Joy Riggs will read and sign her new book, “Crackerjack Bands and Hometown Boosters: The Story of a Minnesota Music Man,” from 11 a.m. to 1 p.m. Saturday, Jan. 25, at Ferguson Books and More in the Grand Cities Mall.
In her book, the Northfield, Minn., author explores the life and achievements of her great-grandfather, G. Oliver Riggs, one of the most renowned community band leaders in the Upper Midwest.
At various times in the early 1900s, G. Oliver Riggs was employed by Grand Forks and other cities, including Crookston, Bemidji and St. Cloud, Minn.
He eventually developed a reputation as one of the most successful directors of youth bands in the United States, Joy Riggs said.
“But after his death in 1946, few people outside of St. Cloud remembered his name or his reputation for building highly disciplined ensembles that provided an extra spark to civic celebrations, while also instilling several generations of young performers with a love for music and a commitment to playing it well.”

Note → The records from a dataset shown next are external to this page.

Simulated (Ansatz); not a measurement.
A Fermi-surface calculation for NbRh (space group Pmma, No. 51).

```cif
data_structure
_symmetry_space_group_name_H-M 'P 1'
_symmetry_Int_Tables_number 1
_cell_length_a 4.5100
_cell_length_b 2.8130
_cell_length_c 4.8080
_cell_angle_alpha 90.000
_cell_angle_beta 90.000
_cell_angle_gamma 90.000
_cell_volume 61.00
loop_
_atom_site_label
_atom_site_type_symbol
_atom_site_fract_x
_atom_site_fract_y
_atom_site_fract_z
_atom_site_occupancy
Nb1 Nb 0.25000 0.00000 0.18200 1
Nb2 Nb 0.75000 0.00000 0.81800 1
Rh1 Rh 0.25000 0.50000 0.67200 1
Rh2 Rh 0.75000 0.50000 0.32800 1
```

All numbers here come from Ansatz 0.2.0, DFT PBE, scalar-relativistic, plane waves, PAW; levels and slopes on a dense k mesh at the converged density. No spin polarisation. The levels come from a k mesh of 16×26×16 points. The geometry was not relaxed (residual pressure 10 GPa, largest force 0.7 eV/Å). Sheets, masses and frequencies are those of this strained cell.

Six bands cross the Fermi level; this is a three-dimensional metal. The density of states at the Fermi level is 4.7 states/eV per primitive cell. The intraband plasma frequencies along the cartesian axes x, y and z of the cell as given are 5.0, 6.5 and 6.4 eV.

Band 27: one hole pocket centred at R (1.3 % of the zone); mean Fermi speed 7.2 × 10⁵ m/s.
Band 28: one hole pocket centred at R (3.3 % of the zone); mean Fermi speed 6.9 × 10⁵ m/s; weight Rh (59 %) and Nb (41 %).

The book follows the careers of Riggs, his wife, Islea, and their children, through times of war, peace, economic hardship and personal tragedy. In her research, the author interviewed former members of Riggs’ ensembles and scoured daily newspapers for information on his movements, contracts, performances and rivalries.
“In so doing, she opens a window onto an aspect of American culture that cannot be adequately conveyed by listening to one or two John Philip Sousa marches,” according to a news release from Nodin Press, the book’s publisher.
“Ultimately, this is a story about civic pride, community participation and the power of music to transform lives and connect people across generations.”